According to books from 1836 and 1859, the fresh May butter was made into the shape of a sheep (lamb) lying down, dog, pyramid, etc. and taken to their regular customers in a "beautiful milk-bowl adorned with grass and flowers" and white cloths. Lambs of butter had green grass, buttercups or primroses/cowslips flowers stuck in their mouths.
"Many dairymen [in Holland] are accustomed in spring, when the first grass butter is made, to send their regular customers a few little lumps of fresh May or grass butter. These presents generally have a peculiar form, and on the specimens most carefully prepared some animal is moulded, as a sheep lying down, a dog, &c., with a bunch of green grass or buttercups in its mouth. The dairywoman herself usually presents this butter in a beautiful milk-bowl adorned with grass and flowers, covered with glittering white cloths."
Milch Cows and Dairy Farming... by Charles Louis Flint. NY: 1859
"Butter.—There are three distinct kinds of butter made in Holland: Grass butter, made when the cows are grass; Whey butter, from the whey of sweet milk cheese; and Hay butter, made in winter.

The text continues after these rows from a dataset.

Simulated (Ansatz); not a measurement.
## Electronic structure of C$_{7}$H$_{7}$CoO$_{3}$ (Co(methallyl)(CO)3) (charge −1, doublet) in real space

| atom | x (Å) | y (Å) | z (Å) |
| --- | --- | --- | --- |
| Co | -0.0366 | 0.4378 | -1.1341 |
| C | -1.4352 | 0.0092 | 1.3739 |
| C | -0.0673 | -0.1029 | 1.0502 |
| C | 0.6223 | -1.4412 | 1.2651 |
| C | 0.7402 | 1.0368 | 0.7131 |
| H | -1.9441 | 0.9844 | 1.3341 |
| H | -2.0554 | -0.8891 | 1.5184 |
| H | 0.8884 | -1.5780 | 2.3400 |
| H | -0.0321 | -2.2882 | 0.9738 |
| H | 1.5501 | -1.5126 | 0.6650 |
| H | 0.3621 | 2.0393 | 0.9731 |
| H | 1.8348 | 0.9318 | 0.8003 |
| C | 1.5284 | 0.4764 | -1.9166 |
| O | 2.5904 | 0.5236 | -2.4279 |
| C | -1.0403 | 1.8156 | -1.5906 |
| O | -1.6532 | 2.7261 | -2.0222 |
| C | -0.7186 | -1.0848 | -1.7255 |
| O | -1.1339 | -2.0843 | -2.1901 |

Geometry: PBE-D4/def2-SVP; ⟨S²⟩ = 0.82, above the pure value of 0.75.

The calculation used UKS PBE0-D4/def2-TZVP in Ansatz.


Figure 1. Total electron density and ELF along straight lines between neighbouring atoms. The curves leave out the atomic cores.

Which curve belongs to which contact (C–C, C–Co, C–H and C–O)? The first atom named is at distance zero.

When the cows have been three weeks at grass, the butter is delicious, is made in fanciful shapes of lambs, [or pyramids] or stuck with the flowers of the polyanthus (primrose/cowslip), &c., and sells as high as 44 stivers, 60 to 70 cents, the 17oz. or Dutch pound."
Frenchman Jean-Francois Millet's painting "Peasants bringing home a calf born in the fields" from 1864 (at the Art Institute of Chicago) is interesting since it shows how a calf born out in the field could be easily moved to shelter.